The Feral Cooks are finally proud owners of a stand mixer. Why the wait, you ask? ‘Cuz we really don’t have a lot of extra room for one, given our other gadgets, but the need to start making better breads finally led to a purchase.
I immediately got to work finding a recipe for making the bread for Vietnamese banh mi sandwiches. The first crack at making them was from a Tasty Little Dumpling blog recipe.
The bread turned out quite good, but from what I had read of other methods, the recipe seems like a bit of a shortcut, compared to some of the days-long recipes I want to eventually try. Again, not to knock this recipe at all—the results were quite good, as our friends will attest.
One thing you’ll need for a lot of these good bread recipes is a digital kitchen scale that reads in grams. I bought digital scale years ago while living in Japan, so it measures in grams, but you should be able to buy one online (not Amazon, please) that switches between grams and ounces, if you need ounces, too. If you have only an ounce scale, just remember that 1 oz = 28 grams.

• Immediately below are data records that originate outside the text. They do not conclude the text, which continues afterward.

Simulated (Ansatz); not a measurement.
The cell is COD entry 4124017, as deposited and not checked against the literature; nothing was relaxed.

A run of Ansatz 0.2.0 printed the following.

Last, it’s a little easier to make these if you have a baguette tray, which are pretty easy to find. Otherwise, a clean towel can be configured to work pretty well.
What you’ll need:
- 500 grams bread flour
- 8 grams kosher salt
- 6 grams sugar
- 1 packet instant-rise yeast
- 350 ml water that’s about 100 degrees F
What to do:
In a large bowl, combine the bread flour, kosher salt, sugar and instant rise yeast by mixing well.
Add all dry these mixed dry ingredients to a stand mixer with a dough hook and combine with the water. Mix on speed setting #2 for a few minutes until all the dry ingredients are well combined. Let the dough rest for 2-3 minutes.
Now increase speed setting to #3 and knead the dough for 5 minutes. Let dough rest for 5 minutes, then knead it again for another 5 minutes at the same speed.
To check is the dough is ready for the next step, see if it stretches without tearing. If so, it’s ready. If not, knead it for a few more minutes and do the stretch check again. When it’s ready, form it into a large ball and transfer it to a large, greased bowl and cover it with a clean kitchen towel. Put the bowl in a warm place for 1 hour, such as the oven with its lights on or someplace similar.
Knead the dough by hand a little bit to release all the air bubbles, and re-form it into a ball. Cover it again in the bowl with a towel and let it sit in a warm place again for 30 more minutes.
Now the dough is ready for shaping, so divide it into 8 equal peaches. Don’t be afraid to weigh them to get the portions right.
Punch down each of the 8 pieces to release any air bubbles, then torm them into the traditional tube-like shape with tapered ends.
Hang in there, you’re almost ready to bake.
Put the shaped banh mi blobs onto your baguette tray, spacing them evenly. Cover with a kitchen towel, and it’s AGAIN back to a warm place for a further 30 minutes.
15 minutes into this last 30 minutes, start heating up your oven to 450 so it’s ready at the end of the 30 minutes, because it will be time to put them in the oven. Finally!
Carefully remove the towel from the baguette tray and lightly spray the dough with water and quickly put a slit in the top of each piece with a razor or very sharp knife.
In a smooth motion, open the oven door, put in the baguette pan and spray a little water into the oven before quickly closing the door.
Bake for about 20-23 minutes. If your oven has hot spots, rotate the pan within the oven 180 degrees halfway through the cooking time.
When done, let them cool on the baguette rack and enjoy! They’ll be delicious!